AI Jesus learned from the Bible using a so-called Boltzmannian natural-language processing model.
And the results speak for themselves with passages that could be mistaken at first glance as real New Testament prophecy.
One text reads: “The Plague shall be the fathers in the world; and the same is my people, that he may be more abundant in the mouth of the LORD of hosts.
And although some of the verses do not flow as naturally as real scripture, they demonstrate the power of language-learning AI.
Mr Durendal said: “This orderliness/randomness trade-off is one characteristic of AI language models.
“You can have a more interesting model that takes artistic liberties and produces some glitches.
“Or you can have more mundane, more technically proficient writing. But not both.”
But AI Jesus is not the first time engineers have attempted to create convincing works of art through machine learning.
IBM’s Watson Beat, for instance, used a neural network to create background music for a Red Bull Racing video.
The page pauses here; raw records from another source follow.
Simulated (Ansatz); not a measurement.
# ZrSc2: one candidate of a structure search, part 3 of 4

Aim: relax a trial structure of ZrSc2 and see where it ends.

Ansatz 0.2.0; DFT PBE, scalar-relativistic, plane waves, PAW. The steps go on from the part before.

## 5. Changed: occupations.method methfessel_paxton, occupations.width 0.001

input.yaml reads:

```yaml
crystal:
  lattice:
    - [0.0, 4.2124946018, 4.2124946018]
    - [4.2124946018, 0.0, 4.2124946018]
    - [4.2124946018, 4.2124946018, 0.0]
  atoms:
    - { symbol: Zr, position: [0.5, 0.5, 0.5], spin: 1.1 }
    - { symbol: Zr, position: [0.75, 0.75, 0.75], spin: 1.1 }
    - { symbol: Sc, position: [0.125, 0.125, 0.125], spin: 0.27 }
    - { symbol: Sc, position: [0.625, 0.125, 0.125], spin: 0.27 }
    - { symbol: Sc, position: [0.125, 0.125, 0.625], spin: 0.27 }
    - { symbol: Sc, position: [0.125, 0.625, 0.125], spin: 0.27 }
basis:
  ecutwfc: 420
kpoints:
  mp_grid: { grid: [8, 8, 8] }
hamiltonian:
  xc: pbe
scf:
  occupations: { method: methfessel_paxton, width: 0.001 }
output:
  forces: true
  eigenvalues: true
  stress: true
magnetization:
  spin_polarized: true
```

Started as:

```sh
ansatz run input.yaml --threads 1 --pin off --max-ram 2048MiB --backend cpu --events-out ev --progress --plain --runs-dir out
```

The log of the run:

Eric Borgos, the owner of Impulse Communications Inc, similarly used open-source language models to create song lyrics.
The end result is the Song Lyrics Generator, which can be used online.
Mr Borgos said: “I fed it lots of songs to learn from, and eventually, it was able to output lines that sounded coherent.
“Overall the project involved around 50 hours of programming, but the end result was worth it.”